Leopold (Lipót) Auer

The Veszprém-born Lipót Auer (1845–1930) was a significant character of music world as a famous concert violinist, conductor and as a violin professor. Europe, Russia and the United States are equally proud of the Hungarian musician. This son of Veszprém became the solo violinist at the court of the Russian Tzar, a state official with noble rank, a professor at the Saint Petersburg Conservatoire and the Director and Conductor of the Russian Music Society within a few decades. Countries, kings and sultans competed to hear him play. He was awarded various medals including the Meiningen Cross, the Cross of the French Legion of Honor and the Saint Vladimir Honors.

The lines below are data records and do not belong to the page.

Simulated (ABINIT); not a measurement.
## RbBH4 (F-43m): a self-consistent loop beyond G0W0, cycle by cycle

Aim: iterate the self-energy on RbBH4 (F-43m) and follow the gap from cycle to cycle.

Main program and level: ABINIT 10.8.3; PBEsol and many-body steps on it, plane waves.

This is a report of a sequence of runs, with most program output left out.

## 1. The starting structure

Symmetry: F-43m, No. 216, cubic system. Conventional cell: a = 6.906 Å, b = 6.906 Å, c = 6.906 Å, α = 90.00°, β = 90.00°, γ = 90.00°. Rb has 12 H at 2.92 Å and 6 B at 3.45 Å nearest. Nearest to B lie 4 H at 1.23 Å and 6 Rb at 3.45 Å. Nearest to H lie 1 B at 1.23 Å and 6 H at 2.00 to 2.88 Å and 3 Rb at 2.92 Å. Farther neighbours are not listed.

When he moved to Saint Petersburg he took over the Violin Department of the Conservatoire from Wieniawski. Auer is the founder of the method recognized as well as admired as the ‘Russian Violin School’ today and which has started an unprecedented series of successes. All the significant Russian violinists regard themselves as Auer’s students as his pedagogy has been passed on from teacher to student for a hundred years now… When Auer was travelling to the major cities of Europe he was followed everywhere by a group of young violinists, waiting to learn from a captured moment potentially more than they had done for years before. Can there be more to a master and students relationship than that?

The influential artist

Auer’s personality impressed his contemporaries wherever he worked. In Russia he became the Tzar’s Solo Violinist and a state official of noble rank. In Paris he earned the Cross of the Legion of Honor and was also good friends with Eugene Napoleon, the son of the exiled emperor. The Turkish Sultan Abdul Hamid II, just like Oscar The King of Sweden were passionate to hear him play. The Prince of Wales as well as Gladstone, Prime Minister of England, considered it an honor to meet Auer. After the revolution in Russia the United States welcomed him with open arms: he became the professor of the world’s top art schools, as the Juilliard Graduate School of Music (New York) and the Curtis Institute (Philadelphia). He had concerts in the Carnegie Hall even at the age of 80. The most prestigious composers and instrumental artists of the time, such as Tchaikovsky, Rubinstein, Sarasate, Rimsky-Korsakov, Franz Liszt and Sergey Rachmaninov were proud of his friendship. Several world famous artists were taught by him, including Mischa Elman, Jascha Heifetz, Nathan Milstein and Efrem Zimbalist, and we could easily continue the long list of violin virtuosos.

Auer was an artist and a teacher, Christian and Jewish, Russian and American at the same time. And of course Hungarian as he put it:

“The identity of every artist is decided by their home soil.”